Trevor Bayliss has admitted England’s batting is “a concern” and warned that “60s aren’t enough” if they are to win the Ashes.
England’s batsmen recorded five half-centuries on the way to victory over a modest Cricket Australia XI in Adelaide. But none of them went on to score more than 63 and, at one stage in their second innings, they lost four wickets for three runs and seven wickets for 47.
With the Test series beginning in Brisbane on November 23, Bayliss has implored his batsmen to make use of the final warm-up match (against the same opposition, starting in Townsville on Wednesday) to find some form.
“Sixties aren’t enough,” Bayliss said. “We need 160s. Batting collapses have been a concern for us for a little while. We have games like that, where we lose wickets like that, and it is a concern. The batsmen realise they have got to do better and they are working hard to do that.
“By all accounts the wicket in Townsville is a pretty good one. It’s quite flat. Hopefully that will help our batters make some big scores. Not just spend time in the middle, but make hundreds. That’s definitely what we will need throughout this Test series.
“It would be great if we could have some hundreds, that’s for sure. Obviously once the Test series comes around, the intensity of that competition, hopefully that really kicks our batters into gear.”
Bayliss did take some encouragement from the form of England’s more inexperienced batsmen, though, and insisted he was not too concerned about Alastair Cook‘s struggle for runs.
“Our more inexperienced batters have actually spent some time in the middle,” he said. “Before the series they were the ones under pressure the most because they don’t have a great deal of experience in Australian conditions.
“The wicket in Adelaide was a bit slow and the longer grass on the outfield certainly slowed the ball up. Seeing the ball racing away on a shorter outfield gives you confidence and we weren’t afforded that. There were a few mediocre scores but it was good to see a number of guys spend time in the middle.
“I don’t have too many concerns about Cooky at the top of the order. It’s probably fair to say he always looks a bit rusty. He’d be the first to admit that.
“He would like to be scoring a few more runs, but he’s played almost 150 Tests, I’m sure he’s been through this before. He’s hitting plenty in the middle of the bat in the nets.”
Bayliss was also encouraged by the improvement shown by the bowlers in Adelaide. While he seems bemused by the apparent epidemic of injuries to bowling options – he admitted that Mark Wood, Tom Helm and Liam Plunkett might all have been selected ahead of George Garton as cover in Townsville – he was optimistic about Jake Ball‘s recovery and impressed by Craig Overton.
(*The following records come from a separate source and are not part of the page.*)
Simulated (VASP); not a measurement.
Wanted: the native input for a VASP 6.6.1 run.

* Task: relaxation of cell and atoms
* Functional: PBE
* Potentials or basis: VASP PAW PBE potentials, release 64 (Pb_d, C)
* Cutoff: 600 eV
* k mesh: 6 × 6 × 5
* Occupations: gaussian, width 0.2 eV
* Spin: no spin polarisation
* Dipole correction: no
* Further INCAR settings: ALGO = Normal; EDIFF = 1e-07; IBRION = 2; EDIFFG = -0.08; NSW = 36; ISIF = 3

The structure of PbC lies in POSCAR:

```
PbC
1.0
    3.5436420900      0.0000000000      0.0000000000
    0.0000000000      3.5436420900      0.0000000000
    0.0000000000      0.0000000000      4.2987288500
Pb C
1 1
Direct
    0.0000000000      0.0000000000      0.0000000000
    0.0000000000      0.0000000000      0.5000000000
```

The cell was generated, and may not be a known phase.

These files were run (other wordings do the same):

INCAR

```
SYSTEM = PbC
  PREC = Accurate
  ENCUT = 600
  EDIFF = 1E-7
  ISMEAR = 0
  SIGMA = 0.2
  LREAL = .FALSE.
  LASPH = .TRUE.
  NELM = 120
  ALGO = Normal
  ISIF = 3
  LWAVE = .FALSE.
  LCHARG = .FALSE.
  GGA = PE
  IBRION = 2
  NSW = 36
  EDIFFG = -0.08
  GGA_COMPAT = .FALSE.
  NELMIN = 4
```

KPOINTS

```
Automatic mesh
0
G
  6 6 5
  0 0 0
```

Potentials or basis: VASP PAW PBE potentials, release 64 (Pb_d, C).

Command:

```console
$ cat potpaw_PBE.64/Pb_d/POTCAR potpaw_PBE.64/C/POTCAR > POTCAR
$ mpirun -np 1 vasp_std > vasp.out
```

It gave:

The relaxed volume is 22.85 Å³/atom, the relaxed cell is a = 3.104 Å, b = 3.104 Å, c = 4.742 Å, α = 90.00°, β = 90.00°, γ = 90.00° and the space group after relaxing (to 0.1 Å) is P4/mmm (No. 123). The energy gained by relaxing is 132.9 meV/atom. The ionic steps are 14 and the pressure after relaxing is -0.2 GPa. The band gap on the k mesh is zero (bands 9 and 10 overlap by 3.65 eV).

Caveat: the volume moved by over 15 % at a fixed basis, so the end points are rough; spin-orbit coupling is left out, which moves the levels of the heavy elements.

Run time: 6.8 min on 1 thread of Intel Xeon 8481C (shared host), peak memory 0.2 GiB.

“We got our lengths a lot better here,” Bayliss said. “In Perth, we bowled a lot of half-volleys and a lot of long-hops. In this match we got the lengths better and put pressure on the opposition.
“This is the first time I’ve seen Craig up close over a long period of overs. He’s not necessarily quick but he bowls a heavy ball and good lengths. And he’s consistent with that.
“Jake is fairly confident. It is possible he could be fit for the game in Townsville but we will probably rest him there and make sure that he is right for selection for that first Test. He should be fine in seven to 10 days.
“Why did we call-up George Garton? Because he’s fit. Wood and Helm were our first two choices. They are coming out with the Lions but aren’t quite up to game speed. They have only been bowling in the nets for a week or two so we were a bit concerned about them in a four-day game. Plunkett missed the last game in the BPL with a slight hamstring strain so it’s down to Garton or Josh Tongue, who were both coming out with the Lions. Garton will join us for the Townsville game then go back to the Lions camp. The Lions will come to some of our training sessions in Brisbane or Perth.”
He did reiterate his disappointment at the standard of opposition in the warm-up games, but accepted that Australia would find similar circumstances in England.
“It’s just the way it is,” he said. “Australians would say the same when they come over to England. Some of the county teams are full of second XI players. Both sides would love to come across a stronger outfit to really be tested out. But you go round the world and it’s the same everywhere.”
England flew to Townsville – via Brisbane – on Sunday. While they have confirmed that Moeen Ali and Stuart Broad will play in this week’s game, it remains unclear which other bowlers will join them. Both Chris Woakes and Overton have intimated they would like to play, but the England management may be reluctant to risk them with their options so limited and the Test series so close.